- Eldon Peterson
Trick or Not?
As Halloween approaches this weekend, I feel once again the tension between the sacred and the secular. As I listen to those around me, most are indifferent at best to the origins or meaning of Halloween. Some wonder, “Does it really matter?” It is likely that you too have given the origins little thought.
Parent and child alike speak about their fun in planning what costume they will wear this year to “celebrate the holiday.” For most, Halloween has no greater meaning than fun and candy. However, should fun be the driving power behind all that we do? Does it matter what we celebrate? I am all for having fun, but we are wise to ask if what we are celebrating at Halloween is worthy of our praise?
Because most are simply celebrating the fun it matters little to them what the day represents. Most, celebrate Halloween as they do Christmas; they celebrate the day not the meaning behind it. As a result, Halloween means nothing more than giving out candy and dressing up in costumes and Christmas, disassociated from the birth of Christ, is about a family gathering and the exchanging of gifts.
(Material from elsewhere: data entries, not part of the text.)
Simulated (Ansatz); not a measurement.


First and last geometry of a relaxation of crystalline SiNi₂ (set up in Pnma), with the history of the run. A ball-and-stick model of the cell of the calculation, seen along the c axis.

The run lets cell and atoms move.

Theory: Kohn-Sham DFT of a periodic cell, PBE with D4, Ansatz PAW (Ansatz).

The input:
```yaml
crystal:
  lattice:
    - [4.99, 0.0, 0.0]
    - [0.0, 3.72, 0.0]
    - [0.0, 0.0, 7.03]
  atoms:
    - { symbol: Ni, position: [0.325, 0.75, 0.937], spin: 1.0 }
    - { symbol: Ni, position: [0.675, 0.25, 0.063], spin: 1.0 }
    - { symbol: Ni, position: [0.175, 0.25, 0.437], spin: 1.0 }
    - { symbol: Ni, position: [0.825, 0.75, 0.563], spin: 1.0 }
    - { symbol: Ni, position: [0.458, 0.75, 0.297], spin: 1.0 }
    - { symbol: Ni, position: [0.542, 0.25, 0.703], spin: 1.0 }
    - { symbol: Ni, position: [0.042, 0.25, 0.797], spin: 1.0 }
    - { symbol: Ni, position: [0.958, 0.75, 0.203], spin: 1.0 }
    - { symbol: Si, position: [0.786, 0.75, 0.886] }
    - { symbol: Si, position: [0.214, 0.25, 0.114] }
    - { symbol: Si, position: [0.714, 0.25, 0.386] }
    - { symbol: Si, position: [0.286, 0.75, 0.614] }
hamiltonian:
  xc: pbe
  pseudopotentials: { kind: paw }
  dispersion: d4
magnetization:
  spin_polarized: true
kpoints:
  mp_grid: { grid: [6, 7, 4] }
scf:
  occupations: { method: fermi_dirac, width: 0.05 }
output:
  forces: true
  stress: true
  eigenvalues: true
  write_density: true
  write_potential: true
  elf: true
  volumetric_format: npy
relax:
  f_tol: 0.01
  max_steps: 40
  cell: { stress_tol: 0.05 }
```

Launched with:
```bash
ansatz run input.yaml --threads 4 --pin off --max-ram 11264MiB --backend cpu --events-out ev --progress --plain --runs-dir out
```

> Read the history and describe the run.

In a secular society, there is no problem with this. However, shouldn’t the focus of those who follow Christ be different? Is what we are celebrating worthy of praise? I understand that some will find my thoughts to be a bit scrooge like, but please hear me out.
Do you know the origins of “Trick or Treating”? It comes from the Celtic Festival of Samhain where huge bonfires were lit to guide the way of the spirits. Worshipers offered sacrifices and left out food for the spirits, hoping that a "treat" would prevent an evil "trick." Centuries later, descendants of the Celts continued to observe the Samhain festival by dressing as evil spirits. Donned in their costumes they roamed from house to house demanding food for the "spirits" to prevent the home from being harmed. People would put out hollowed turnips lit with candles and carved with demon faces to keep their places safe. Any of this sound familiar?
I hear the objections that this is not is what meant today – so what is your meaning? If we take these words at face value, our “Trick or Treat” greeting is saying either give me some treat or I will pull some trick on you. I realize that rarely is this threat carried out, but what are we teaching with such a greeting? Is it something worthy of praise?
Often “religious” groups have sought to have their cake and eat it too by offering alternatives. Yet, nearly always, candy remains the focus. So is the purpose of dressing up for fun, or is it a means to get candy? Is there something more can we do, can we find something that is praiseworthy?
In the past, our church has done a “Harvest Party”, an alternative activity for the children of our community. Typically, it features a fun, carnival type atmosphere that validates both the parent and child’s enjoyment to dress up while removing some of the baggage attached to the traditional celebrations. However, even this leaves me wondering if there is not something more that we can do.
Maybe we can start by refusing to speak of Halloween as a holiday. The origins of the word “holiday” is “holy-day” a religious festival, then later a day of recreation. The origins of Halloween is an “anti-holyday”. The reason most Christians pause at Halloween is that its origins reflect a darkness that does not glorify God. I fully recognize that the vast majority of people in our community celebrate something quite different, but it does not change the origins.
Second, do we always need an alternative? Can we not communicate what is good and right at all times? Is it good to participate in any activity that has the appearance of evil? How should we think or act? Listen to Paul’s words in Philippians 4:8, “Finally, brothers, whatever is true, whatever is noble, whatever is right, whatever is pure, whatever is lovely, whatever is admirable--if anything is excellent or praiseworthy--think about such things.”
Can we celebrate the creativity expressed in costumes and the fun of dressing up without the association with what is evil? If so, why should we succumb to the pressures to do it only at Halloween? My hope is that whatever you decide to do this Halloween that you will ask yourself if it is praiseworthy – think about such things.